The EU's attack on big US firms is a big mistake

European fines and sanctions against US companies like Microsoft and Intel are good for their competitors, but are not necessarily good for competition

By Wayne Crewsand Alberto Mingardi  / 

Mon, Nov 05, 2007 - Page 9

The decision by the European Court of First Instance to uphold the fine and sanctions the European Commission imposed upon Microsoft in 2004 appears to have justified the commission's interventionist approach to competition policy. A five-year investigation of Intel may also end with severe penalties.

But the EU should not rejoice at this seeming triumph over US "big business." Instead, it should ponder if its policies actually make Europe hospitable for innovating enterprises.

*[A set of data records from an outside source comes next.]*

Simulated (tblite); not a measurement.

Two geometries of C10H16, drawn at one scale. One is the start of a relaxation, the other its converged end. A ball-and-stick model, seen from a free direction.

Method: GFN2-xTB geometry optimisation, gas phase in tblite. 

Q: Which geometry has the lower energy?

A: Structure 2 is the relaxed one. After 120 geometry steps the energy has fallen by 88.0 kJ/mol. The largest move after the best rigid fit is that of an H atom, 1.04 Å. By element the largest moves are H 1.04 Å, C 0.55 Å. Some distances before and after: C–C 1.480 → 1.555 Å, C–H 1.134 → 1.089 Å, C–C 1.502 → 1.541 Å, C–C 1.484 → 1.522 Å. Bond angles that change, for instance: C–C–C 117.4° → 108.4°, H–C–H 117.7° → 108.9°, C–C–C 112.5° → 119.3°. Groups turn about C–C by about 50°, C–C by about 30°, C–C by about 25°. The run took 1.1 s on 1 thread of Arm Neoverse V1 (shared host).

Italian Minister for Trade and Europe Emma Bonino, commenting upon the Microsoft ruling, observed that the very name Microsoft evokes "what the US is capable of doing."

To Bonino, if a company of comparable significance isn't being born in Europe, it is because "we haven't been able to set up a favorable climate for it to flourish."

The European Commission's approach to competition policy won't move Europe toward that better climate. Indeed, high-tech companies like Microsoft and Intel are particularly unsuitable targets for antitrust policing, because regulators cannot possibly move at the speed of Internet time.

Consider computer operating systems, business accounting software, databases, Internet search engines, silicone chips, broadband services, cable and cellular telephony. All are examples of fast-moving industries in which competition is fierce and great wealth is created.

Just as competition authorities on both sides of the Atlantic have been losing sleep over the Windows monopoly, Microsoft's desktop model is threatened today by handheld devices and Google's dispersed online computing model. Intel is subject to parallel threats from a myriad of chip and hardware makers.

Regulators contribute no value to this high speed evolutionary process. Rather than preventing monopolization and restraint of trade, as the theory goes, antitrust regulation in the "new economy" is a new face of the old "industrial policy," allowing bureaucrats to manipulate economic outcomes and favor companies dearer to them than the consumers' choice.

The only beneficiaries of government officials' telling Microsoft how to make software are Microsoft's competitors -- and not competition.

Yet regulators persist in trying to inject themselves into these fields, with antitrust authorities claiming that they are ripe with anti-competitive practices and exercises of "undue market power" by the most successful market participants.

EU competition law allows policymakers to intervene at will, increasing uncertainty, damaging wealth creation and consumer well-being.

Efficient companies are punished for their success by being held to a special standard that expects them to cuddle their competitors, instead of continuing to out-price and outsell them, to the benefit of consumers.

Even if Microsoft may have engaged in sharp competitive practices, the EU's competition authorities have not been content with slapping its wrists, but got involved in deeply intrusive remedies, including the unbundling of a media player from Microsoft's operating system.

Not surprisingly, Microsoft's competitors cheered the commission throughout the entire investigation and appeal.

The commission is thus establishing itself as a friendly venue for businesses that cannot overcome competitors in the market, and seek a second chance in court.

The new European Commission's action against the chipmaker Intel is a good example.

Intel is charged with "abusing" its dominant market position by so called "predatory pricing" (selling below cost) and offering substantial rebates to retain market share and undermine its arch-rival Advanced Micro Devices.

"Predatory pricing" is an old scarecrow of antitrust enforcement. The idea that it is rational for a company to incur enormous losses by selling below cost in order to achieve or maintain a monopoly position has been roundly criticized by economists who argue that situations in which such losses can be recouped by subsequent monopoly profits are extremely rare.

Indeed, empirical research has shown that, throughout history, as far back as the Standard Oil case in the early 20th century, most instances of alleged "predatory pricing" have in fact been cases of superior efficiency.

The problem with "predatory pricing" is that the courts are unlikely to be able to distinguish "unfair" prices from effective competition that is a boon to consumers. It is the less efficient competitors, and not consumers, that are the most likely to benefit from punishing Intel for lowering its prices.

Imposing billions of dollars of fines on the most conspicuous wealth creators is not the way to go.

Europe needs to make the likes of Microsoft and Intel feel at home in Brussels, Paris, or Berlin, not to become a political market leader in supplying sympathetic verdicts to market losers.

Wayne Crews is vice president for policy at the Competitive Enterprise Institute in Washington. Alberto Mingardi is general director of the Istituto Bruno Leoni, a research institute in Milan, Italy.